Jacob Rees-Mogg lashes out at Theresa May’s tax rise plan to fund NHS cash boost
3 min read
Jacob Rees-Mogg has dismissed Theresa May’s plan to hike taxes to help pay for a big spending increase on the NHS.
Taxpayers are expected to help fund part of a £20bn cash boost for the health services alongside what ministers are calling a 'Brexit dividend' of cash saved from leaving the European Union.
But Conservative backbencher and leading Brexiteer Jacob Rees-Mogg has blasted the plan, saying that tax rises could "stall the economy".
Answering questions on an LBC phone-in the Tory MP said: "I don’t think tax rises are necessary. I think it is the wrong approach to the economy.
"You need to look at the cuts to corporation tax, where the rate coming down from 27% to under 20% has led to an over 50% increase in the revenue from corporation tax.”"
“We need to be revisiting all our tax rates to see whether they are at the best rate economically and for raising funds. But there is no room for raising taxes."
He added: "This country is as highly taxed as a percentage of GDP as it has been since the early 1970s, late 1960s - and the idea that there are easy tax rises that won’t have economic effects that actually stall the economy is I think, for the birds.”
The Conservative backbencher also issued a veiled warning to Chancellor Philip Hammond against raising taxes in the next Budget saying: "I don’t think the Conservative party is here to increase taxes.
"Philip Hammond seems to think otherwise but he hasn’t yet presented a budget and he may find there is not a lot of support for tax increases.
“He did try it before, he tried to increase National Insurance and he had to back down, which was a clear attack on the self-employed and a great mistake.
“I think you make money available to the NHS by growing the economy, and you grow the economy by lowering tax rates. I think you stifle the economy by higher tax rates.
"You’ve got £10bn of it coming through from the Brexit dividend and that is important. Then you’ve got the budget deficit which has actually shrunk quite considerably so there is a little room for manoeuvre there."
Asked if he was coming from a different point of view from Theresa May he added: "Well I believe in what we said in our manifesto.
"It is really dangerous territory not to stick to the principle of your promise as well as the small print… but I think the impression at the last election was that we would not raise taxes."
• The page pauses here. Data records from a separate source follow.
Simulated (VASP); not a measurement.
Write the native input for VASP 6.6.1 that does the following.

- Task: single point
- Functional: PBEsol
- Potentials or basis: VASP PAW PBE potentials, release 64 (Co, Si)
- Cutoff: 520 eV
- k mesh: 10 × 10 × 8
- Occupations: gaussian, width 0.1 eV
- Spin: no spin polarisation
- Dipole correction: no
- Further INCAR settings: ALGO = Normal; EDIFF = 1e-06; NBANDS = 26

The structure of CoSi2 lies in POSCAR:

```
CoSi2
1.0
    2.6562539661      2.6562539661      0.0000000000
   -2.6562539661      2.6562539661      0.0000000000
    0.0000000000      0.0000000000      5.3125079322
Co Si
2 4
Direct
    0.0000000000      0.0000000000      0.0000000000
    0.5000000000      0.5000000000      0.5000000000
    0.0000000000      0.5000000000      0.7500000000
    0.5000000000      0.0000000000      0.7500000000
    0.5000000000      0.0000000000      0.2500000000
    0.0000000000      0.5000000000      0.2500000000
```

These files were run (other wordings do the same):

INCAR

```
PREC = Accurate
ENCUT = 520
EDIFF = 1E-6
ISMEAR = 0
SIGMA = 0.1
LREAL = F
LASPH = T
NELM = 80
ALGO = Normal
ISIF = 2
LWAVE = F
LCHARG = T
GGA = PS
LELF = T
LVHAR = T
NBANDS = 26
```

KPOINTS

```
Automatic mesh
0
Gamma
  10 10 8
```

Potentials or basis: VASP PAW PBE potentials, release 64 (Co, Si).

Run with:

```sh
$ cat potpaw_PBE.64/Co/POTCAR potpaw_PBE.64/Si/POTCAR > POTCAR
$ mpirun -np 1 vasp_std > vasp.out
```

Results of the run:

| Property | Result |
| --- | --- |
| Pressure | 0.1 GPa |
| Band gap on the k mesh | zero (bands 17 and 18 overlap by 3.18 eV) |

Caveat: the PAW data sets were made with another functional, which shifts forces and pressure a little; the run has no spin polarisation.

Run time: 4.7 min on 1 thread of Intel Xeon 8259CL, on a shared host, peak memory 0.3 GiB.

Mr Rees-Mogg's intervention comes after Labour reported Mrs May to the Advertisting Standards Authority over her 'Brexit dividend' pledge, which followed a high-profile promise from Brexiteers to spend £350m-a-week extra on the NHS through funds no longer sent to Brussels.
Independent experts at the Institute for Fiscal Studies have also challenged the claim of fresh money to spend after the UK leaves the EU, citing existing spending commitments made since the Brexit vote, Britain's divorce bill and an expected economic downturn.